I used to have this idea that true creativity was born of struggle and torture, or my best work anyway. Having my family going through so much, and also being a debut novelist, has taught me that while there is some of that, it’s the play that keeps me coming back.
Who cares if it’s a masterpiece and/or if it never sees the light of day? I’m having too much fun with this character, that setting, this idea.
My partner recently pointed out to me that I only seem to finish a manuscript when I’m convinced it’s doomed to fail. When he said it I busted out laughing, doubled over and gasping. He thought I'd lost it, but it was funny cos it's true. And I'd only just been contemplating it for the last 24 hours when he raised it. Let's review:
I only finished the first draft of Ghost Bird cos I knew it wouldn’t win the David Unaipon, but it was always a goal of mine to submit to it and I wanted those judges’ feedback. Click the link above to see how that's going.
I only completed a children’s picture book as a fun Christmas present for all my niblings. It's now signed to Magabala Books.
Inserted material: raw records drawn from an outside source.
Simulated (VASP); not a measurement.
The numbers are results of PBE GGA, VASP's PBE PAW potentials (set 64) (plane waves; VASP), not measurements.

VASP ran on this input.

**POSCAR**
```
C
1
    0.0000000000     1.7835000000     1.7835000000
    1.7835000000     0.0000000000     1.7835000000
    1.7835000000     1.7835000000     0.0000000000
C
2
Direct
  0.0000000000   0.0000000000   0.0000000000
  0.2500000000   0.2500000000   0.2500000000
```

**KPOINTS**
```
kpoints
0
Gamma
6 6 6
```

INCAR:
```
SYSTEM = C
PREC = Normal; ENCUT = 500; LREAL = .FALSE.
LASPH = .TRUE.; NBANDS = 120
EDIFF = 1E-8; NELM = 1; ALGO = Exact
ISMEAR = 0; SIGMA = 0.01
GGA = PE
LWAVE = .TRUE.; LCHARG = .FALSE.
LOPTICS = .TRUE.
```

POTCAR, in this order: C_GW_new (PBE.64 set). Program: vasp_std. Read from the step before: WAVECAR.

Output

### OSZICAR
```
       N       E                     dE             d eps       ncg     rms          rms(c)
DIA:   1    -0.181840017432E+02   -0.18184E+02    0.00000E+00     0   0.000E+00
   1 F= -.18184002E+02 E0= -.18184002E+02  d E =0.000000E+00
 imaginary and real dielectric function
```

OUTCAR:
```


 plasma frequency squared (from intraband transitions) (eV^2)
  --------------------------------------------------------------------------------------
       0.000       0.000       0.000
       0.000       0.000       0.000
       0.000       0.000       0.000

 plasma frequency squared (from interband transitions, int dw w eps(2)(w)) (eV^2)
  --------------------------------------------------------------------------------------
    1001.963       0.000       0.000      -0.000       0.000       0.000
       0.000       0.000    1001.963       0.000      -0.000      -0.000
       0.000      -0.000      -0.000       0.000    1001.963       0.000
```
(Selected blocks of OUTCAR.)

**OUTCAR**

I only finished my middle grade fantasy novel, Washpool, because it was a fun exchange with my niblings. It's won a fellowship and more news is coming.
I only finished my exegesis draft because I’m sure it won’t pass. Somehow my supervisor likes it.
Every last one of these projects I convinced myself sucked at some point. But it meant I finished it.
Why not embrace the fail if it means I get to stay in the play space?
There’s plenty of time later to freak out about what it ‘should’ be, look like, equate to, how it’ll be seen. Freak out I will, but the longer I can stay in play mode, the better everything becomes.
I've been taking breaks between my PhD and freelance work to play with a graphic novel idea for my niblings. It was a total blast, till I fell into the trap of worrying if it was even publishable. I can't even draw, where would I find an artist? What possible reason could I think I'm even capable to writing something like this? I should stick to my wheelhouse! I started a comparison spiral that kept me awake till 1am. And for what?
I woke up this morning thinking, 'Fuck it'. Who cares if it sucks? Who cares if it's not my forte, who says I have to be on par with others anyway? I'm having fun, and I don't need everything I write to be publishable. It's boring sticking to what I know, I'll never learn or grow that way.
With that in mind, I’m taking on new challenges. Everything may fail, and to galvanise myself I'm just going to assume it all will. Fuck it. Let’s just play and see what happens!